Before long my car flashed a low battery warning: we’d drained it on the dance pop and the ventilation. Seeing it, the boy sat up, panicked, and was overcome with nervousness. He explained that if the battery died we’d be stranded forever in the parking lot. I was seventeen, so I didn’t really know how a car battery worked. I took his word for it.
For an hour we drove on a long, bent neck road with no streetlights while he wheezed beside me. Every half mile he tensed up, gripping the door handle in preparation for the breakdown, all the while begging me not to let him die alone in a roadside ditch; as if I was making this happen, or I was doing this to him. He cussed me out, lamenting that I’d made him lie to everyone he loved for some kissing in a car. That, he worried, was all his life was going to be.

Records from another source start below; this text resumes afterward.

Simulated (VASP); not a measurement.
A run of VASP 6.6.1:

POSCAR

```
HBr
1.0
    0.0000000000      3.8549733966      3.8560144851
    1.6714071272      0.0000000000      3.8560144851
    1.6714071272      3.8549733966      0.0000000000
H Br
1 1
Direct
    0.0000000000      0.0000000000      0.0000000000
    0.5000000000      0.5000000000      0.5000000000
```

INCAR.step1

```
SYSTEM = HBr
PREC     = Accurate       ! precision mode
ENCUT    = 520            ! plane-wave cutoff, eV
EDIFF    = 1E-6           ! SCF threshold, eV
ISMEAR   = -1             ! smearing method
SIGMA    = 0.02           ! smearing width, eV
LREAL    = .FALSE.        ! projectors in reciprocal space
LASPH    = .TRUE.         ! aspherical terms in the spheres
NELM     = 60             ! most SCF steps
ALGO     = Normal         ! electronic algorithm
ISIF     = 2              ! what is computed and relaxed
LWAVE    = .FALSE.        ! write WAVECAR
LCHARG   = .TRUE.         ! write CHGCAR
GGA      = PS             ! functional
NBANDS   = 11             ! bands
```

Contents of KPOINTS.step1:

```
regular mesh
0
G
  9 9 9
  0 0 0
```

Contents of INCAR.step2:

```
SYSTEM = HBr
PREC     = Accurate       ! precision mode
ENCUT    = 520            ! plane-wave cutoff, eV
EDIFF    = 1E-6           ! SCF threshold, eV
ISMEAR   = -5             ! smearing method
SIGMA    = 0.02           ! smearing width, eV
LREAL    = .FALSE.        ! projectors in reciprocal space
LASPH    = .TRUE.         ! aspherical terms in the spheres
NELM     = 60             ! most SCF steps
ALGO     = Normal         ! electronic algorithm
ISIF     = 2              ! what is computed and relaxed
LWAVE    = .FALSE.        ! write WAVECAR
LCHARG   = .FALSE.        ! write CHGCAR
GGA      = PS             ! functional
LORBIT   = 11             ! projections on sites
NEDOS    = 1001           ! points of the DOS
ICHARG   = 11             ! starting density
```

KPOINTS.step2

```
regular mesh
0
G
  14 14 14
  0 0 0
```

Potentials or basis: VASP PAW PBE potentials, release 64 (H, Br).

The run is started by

I wanted to feel love or even pity for him, but neither came. They have always been opposite feelings for me. While I drove, I was just angry at how pathetic he’d become, or perhaps had always been. Briefly I considered how easy it would have been, earlier, to press on his ribcage until it caved. Like crushing a pinecone.
The battery didn’t die, nor did he. I dropped the boy back at the Panera Bread. I was relieved to have him gone, though I lingered and watched from the parking lot as he bought tomato soup in a bread bowl and ate it alone in a beige booth near the window.